This is why the <object> element was later added to HTML (by a committee), with exactly these properties (and handling other types of things than images into the bargain, such as MPEG movies).
Another thing not designed by a committee, but just added to a product without consultation, was Frames. These are widely infamous in the interaction community for their lack of user-friendliness, initially and principally for the way that they broke the use of the [back] button. But I have tried to identify all the problems with frames, and this is what I have come up with:
- The [back] problem (which still exists, even if it is not as bad as it was originally).
- You can't bookmark a frameset in the combination of pages it holds.
- 'Page up' and 'page down' usually don't work properly: even if there's only one frame that is scrollable, you usually have to click in it before you can use the paging keys.
- If you do a 'reload', you often get a different result than you started with.
- There are some security worries, when people combine pages from different sites in one frameset.
- Occasionally you can get trapped in a frameset, or you can get nested framesets, and it can be really difficult to get out.
- Search engines only find the pages included in the frames, so you get your search results without the navigation intended.
- Almost no one provides <noframes> content, so searches with search engines like Google are seriously weakened.
In fact I can only find two compelling uses for frames:
- A search and display interface, where the results of some time-consuming search operation are shown in one frame, and clicking on those displays the resultant page in another frame.
- When scripting variables need to be kept over a series of pages.
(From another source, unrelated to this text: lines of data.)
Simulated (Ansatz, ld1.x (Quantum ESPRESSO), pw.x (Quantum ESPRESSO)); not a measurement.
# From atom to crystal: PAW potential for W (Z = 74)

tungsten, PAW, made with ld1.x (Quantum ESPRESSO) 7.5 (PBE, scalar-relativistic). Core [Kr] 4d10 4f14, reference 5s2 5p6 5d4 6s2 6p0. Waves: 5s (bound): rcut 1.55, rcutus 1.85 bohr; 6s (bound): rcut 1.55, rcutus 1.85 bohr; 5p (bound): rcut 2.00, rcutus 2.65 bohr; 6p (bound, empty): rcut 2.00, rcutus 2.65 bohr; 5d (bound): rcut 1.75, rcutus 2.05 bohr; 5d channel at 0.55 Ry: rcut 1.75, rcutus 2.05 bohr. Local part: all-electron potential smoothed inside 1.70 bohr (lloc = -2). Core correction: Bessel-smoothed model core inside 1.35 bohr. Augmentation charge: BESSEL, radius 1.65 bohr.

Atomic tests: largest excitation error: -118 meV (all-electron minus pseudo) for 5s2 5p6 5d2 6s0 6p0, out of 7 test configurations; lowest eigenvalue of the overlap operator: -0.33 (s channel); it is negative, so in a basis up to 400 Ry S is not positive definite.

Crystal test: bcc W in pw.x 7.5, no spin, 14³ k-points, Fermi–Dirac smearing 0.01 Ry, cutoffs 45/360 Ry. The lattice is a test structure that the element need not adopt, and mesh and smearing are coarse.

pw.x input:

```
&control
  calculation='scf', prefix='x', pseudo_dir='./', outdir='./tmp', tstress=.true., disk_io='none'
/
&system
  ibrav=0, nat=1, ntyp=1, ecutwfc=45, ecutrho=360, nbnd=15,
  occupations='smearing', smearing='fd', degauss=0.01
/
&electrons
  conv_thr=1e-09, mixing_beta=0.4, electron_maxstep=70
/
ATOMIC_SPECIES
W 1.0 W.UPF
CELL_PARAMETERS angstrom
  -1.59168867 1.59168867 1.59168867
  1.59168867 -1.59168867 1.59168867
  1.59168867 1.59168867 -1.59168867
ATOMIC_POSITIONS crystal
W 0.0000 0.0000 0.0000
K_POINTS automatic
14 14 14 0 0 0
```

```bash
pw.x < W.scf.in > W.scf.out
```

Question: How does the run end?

All in all a pretty damning charge sheet, and therefore surprising that Frames are so widely used. What is also surprising is that if Frames had been designed in a slightly different way, most of the problems would disappear. If they had been designed not as a variation of HTML, but as a separate sort of document with the content HTML documents as parameters, such as
http://www.example.com/home.frm?nav.html;main.html;banner.html
many of the usability problems mentioned above would never have arisen.
My conclusion? Firstly that "Many eyes make all bugs shallow" also applies to user-interface design bugs, and that user interface people should be involved in the design of notations.